We were really curious about what happens after a company resolves an incident. How long does it take for them to document, review, learn from it, finish clean-up tasks, and complete any other follow-up actions? We work with all kinds of companies, from small start-ups to big Enterprises, and we wanted to find out where they spend their time post-incident.
Follow-ups are crucial. They help prevent the same issue from happening again, improve products, and make resolving future incidents quicker. We analyzed 14,000 follow-ups from real incidents and discovered that, on average, it takes 7 days to complete them. Smaller companies are slightly faster, with those under 100 employees taking around 5 days. The quickest 25% complete follow-ups in under a day, while the slowest 25% take about 3 weeks. Interestingly, medium-sized companies (250-500 employees) are the slowest at completing follow-ups.
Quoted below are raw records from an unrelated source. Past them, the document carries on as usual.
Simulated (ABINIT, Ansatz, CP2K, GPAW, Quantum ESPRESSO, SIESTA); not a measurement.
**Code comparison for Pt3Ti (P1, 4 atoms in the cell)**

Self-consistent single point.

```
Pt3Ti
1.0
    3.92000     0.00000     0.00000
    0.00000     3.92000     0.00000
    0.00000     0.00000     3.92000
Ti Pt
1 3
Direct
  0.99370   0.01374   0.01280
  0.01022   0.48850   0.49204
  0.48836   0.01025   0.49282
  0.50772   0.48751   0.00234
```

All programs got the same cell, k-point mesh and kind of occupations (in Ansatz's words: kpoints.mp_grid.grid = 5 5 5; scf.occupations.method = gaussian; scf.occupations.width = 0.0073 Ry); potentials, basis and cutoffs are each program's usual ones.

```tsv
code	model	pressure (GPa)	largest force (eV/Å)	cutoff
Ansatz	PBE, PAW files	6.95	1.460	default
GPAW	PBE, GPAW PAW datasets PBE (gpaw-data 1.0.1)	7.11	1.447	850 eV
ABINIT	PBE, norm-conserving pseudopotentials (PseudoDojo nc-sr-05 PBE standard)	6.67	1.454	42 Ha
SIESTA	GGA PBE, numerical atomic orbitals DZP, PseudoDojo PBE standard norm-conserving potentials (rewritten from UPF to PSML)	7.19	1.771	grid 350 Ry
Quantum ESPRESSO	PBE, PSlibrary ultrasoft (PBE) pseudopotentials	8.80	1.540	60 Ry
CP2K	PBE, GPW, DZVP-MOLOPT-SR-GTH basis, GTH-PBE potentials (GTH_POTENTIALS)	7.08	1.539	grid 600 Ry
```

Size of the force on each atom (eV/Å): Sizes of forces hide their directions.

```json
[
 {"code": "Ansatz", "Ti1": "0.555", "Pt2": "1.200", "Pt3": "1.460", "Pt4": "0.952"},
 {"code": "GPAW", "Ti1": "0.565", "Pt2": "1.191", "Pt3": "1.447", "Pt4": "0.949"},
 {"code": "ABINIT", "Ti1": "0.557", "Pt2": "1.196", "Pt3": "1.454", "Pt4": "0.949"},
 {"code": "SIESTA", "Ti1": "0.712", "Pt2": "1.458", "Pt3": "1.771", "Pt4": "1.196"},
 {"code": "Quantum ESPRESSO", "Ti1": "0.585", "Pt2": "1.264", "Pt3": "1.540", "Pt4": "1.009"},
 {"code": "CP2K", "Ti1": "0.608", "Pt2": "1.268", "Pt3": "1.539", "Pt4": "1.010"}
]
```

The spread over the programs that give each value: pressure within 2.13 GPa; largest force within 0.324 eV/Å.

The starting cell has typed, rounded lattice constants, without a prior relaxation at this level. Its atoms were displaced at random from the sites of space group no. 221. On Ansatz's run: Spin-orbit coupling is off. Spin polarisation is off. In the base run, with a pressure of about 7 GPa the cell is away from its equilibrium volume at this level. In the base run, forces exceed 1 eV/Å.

Post-incident tasks, like creating postmortem documents and ensuring accurate timestamps, are also important. We looked at 13,000 real incidents and found that, on average, these tasks take less than a day to complete. However, the time spent on each task varies – reviewing follow-up action items takes about 3 hours, creating a postmortem document takes under 2 hours, and completing and sharing the postmortem document takes around 4 days. The fastest 25% complete postmortems within 24 hours, while the slowest 25% take over a week.
It’s essential to get the right people together for a debrief meeting to discuss postmortem learnings. On average, folks schedule this meeting within a day. We’re constantly working on ways to make this process faster and more efficient, like exploring AI-generated learnings.
In conclusion, the post-incident phase is crucial for learning and improvement. By analyzing where companies spend their time during this phase, we aim to help organizations learn from their incidents more quickly and effectively.